Boaz Barak


Boaz Barak is an Israeli-American professor of computer science.
He graduated in 1999 with a B.Sc. in mathematics and computer science from Tel Aviv University He received in 2004 his Ph.D. from the Weizmann Institute of Science with thesis Non-Black-Box Techniques in Cryptography under the supervision of Oded Goldreich. Barak was at the Institute for Advanced Study for two years from 2003 to 2005. In the computer science department of Princeton University he was an assistant professor from 2005 to 2010 and an associate professor from 2010 to 2011. From 2010 to 2016 he was a researcher at Microsoft's New England research laboratory. He is, since 2016, Harvard University's Gordon McKay Professor of Computer Science in the Harvard John A. Paulson School of Engineering and Applied Sciences. He is a citizen of Israel and the U.S.A.

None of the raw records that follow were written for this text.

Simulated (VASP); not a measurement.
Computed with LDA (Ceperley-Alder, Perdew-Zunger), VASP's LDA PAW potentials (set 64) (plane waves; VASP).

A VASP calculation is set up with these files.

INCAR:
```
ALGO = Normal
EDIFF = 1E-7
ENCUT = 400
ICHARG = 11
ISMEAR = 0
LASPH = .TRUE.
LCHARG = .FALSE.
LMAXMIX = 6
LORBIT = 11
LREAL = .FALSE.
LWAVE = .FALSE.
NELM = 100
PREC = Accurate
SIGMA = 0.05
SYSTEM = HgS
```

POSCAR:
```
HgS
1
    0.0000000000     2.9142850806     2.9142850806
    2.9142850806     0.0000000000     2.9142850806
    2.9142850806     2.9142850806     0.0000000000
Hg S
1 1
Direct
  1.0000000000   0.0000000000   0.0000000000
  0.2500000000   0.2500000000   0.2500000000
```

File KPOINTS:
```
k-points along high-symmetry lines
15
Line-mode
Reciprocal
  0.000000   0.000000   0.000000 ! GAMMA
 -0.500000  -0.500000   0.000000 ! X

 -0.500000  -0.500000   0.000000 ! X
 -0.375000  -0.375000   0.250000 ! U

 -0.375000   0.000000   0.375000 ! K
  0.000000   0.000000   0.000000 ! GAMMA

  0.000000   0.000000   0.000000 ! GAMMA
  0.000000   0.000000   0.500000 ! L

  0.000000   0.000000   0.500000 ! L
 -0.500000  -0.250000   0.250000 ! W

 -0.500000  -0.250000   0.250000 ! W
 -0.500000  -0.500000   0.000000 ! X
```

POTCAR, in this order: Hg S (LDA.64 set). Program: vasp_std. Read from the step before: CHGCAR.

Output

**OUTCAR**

He co-authored, with Sanjeev Arora, Computational Complexity: A Modern Approach, published by Cambridge University Press in 2009. Barak also wrote, with David Steurer, extensive notes on the sum of squares algorithm and occasionally blogs on the Windows on Theory blog.
In 2014 Barak was an invited speaker at the International Congress of Mathematics at Seoul. He was selected for Foreign Policy's Top 100 Global Thinkers issue for 2014. With Mark Braverman, Xi Chen, and Anup Rao, he won the 2016 SIAM Outstanding Paper Prize for the paper How to “Compress Interactive Communication”.